Beginner's Guide to HTAP Databases

HTAP, or hybrid transaction/analytics processing, combines transactions, such as updating a database, with analytics, such as finding likely sales prospects.

An HTAP database supports both workloads in one database, providing speed and simplicity. And today, “cloud-native HTAP” is a thing; users want an HTAP database that they can mix and match smoothly with Kafka, Spark, and other technologies in the cloud. Use cases include fraud prevention, recommendation engines for e-commerce, smart power grids, and AI.

HTAP databases work with – and, to a certain degree, are designed for – integration with streaming data sources, such as Kafka, and messaging systems used for advanced analytics, AI and machine learning such as Spark. They serve multiple analytics clients, from business analysts typing in SQL queries, to BI tools, apps, and machine learning models, which generate queries in the scores or thousands per second.

Before HTAP – Separate Transactions and Analytics

HTAP combines different kinds of data processing into one coherent whole. The two types of processing differ considerably. Transaction processing – adding and updating records in a database – demands a very high degree of reliability for single-record operations, along with accuracy and speed. “Update Sandy Brown’s current address” is an example of a transactional update.

Analytics processing, on the other hand, means looking very quickly through one or more database tables for a single record, or many records, or total counts of a type of record. “Find me all the subscribers who live in Colorado and own their own home” is an example of an analytics request.

The first effective databases, first widely used in the 1970s and 1980s, were transaction-oriented. They came to be called online transaction processing (OLTP) systems. OLTP systems were optimized to work on underpowered computers with small hard disks – by today’s standards, of course. The only analytics was through printed reports, which might be sorted on various key fields, such as by state or ZIP code.

When analytics was added on later, the transactional systems were already busy, so the data was copied onto a separate computer, running different software. These databases are called online analytics processing (OLAP) databases. Data warehouses and data marts are specialized OLAP databases that house non-operational data for analysis.

Data on OLAP systems was queried using various languages, which coalesced around structured query language (SQL). At first, analytics queries were entered directly by individual analysts; eventually, business intelligence (BI) programs were used to make querying easier. More recently, software applications generate queries of their own, often at the rate of thousands per second.

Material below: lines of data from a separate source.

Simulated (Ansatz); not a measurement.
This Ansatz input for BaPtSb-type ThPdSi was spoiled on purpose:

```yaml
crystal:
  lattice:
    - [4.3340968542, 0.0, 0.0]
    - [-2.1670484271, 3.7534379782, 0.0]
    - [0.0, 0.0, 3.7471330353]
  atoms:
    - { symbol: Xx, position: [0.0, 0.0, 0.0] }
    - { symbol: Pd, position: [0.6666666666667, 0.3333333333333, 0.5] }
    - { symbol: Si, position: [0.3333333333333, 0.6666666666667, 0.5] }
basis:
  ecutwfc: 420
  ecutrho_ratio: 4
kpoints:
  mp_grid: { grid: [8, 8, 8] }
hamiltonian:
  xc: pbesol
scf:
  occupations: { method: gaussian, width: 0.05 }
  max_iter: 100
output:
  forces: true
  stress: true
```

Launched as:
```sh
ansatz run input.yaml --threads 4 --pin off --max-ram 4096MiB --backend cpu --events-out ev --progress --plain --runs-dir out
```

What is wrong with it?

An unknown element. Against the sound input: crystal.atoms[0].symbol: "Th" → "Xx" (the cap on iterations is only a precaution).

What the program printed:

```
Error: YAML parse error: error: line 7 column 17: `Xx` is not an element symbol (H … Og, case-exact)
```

An entire process and discipline called extract, transform, and load (ETL) was created, simply to move data from OLTP to OLAP. As part of the ETL process, data owners may mix different databases of their own, externally purchased data, social signals, and other useful information. However, the use of three different silos means that data in the OLAP databases is always out of date – often from one day to one week old.

The Move to HTAP

The OLTP/ETL/OLAP structure is still widely used today. However, over time, both OLAP and, more slowly, OLTP databases were given the ability to work in a distributed fashion. That is, a single data table can now be distributed across multiple machines.

Being distributed across several servers allows the data table to be much larger. A distributed data table can have its performance boosted at any time, simply by adding more servers to handle more transactions or reply to more queries. A database – one or more data tables, serving related functions on overlapping data – can now run on a flexibly sized array of machines, on-premises or in the cloud.

As these capabilities have added, the exciting possibility of intermixing OLTP and OLAP capabilities in a single database has come to fruition. The database software that makes this possible was named hybrid transaction and analytics processing (HTAP) by Gartner in 2013. In 2014, the first version of SingleStoreDB's HTAP product was made available.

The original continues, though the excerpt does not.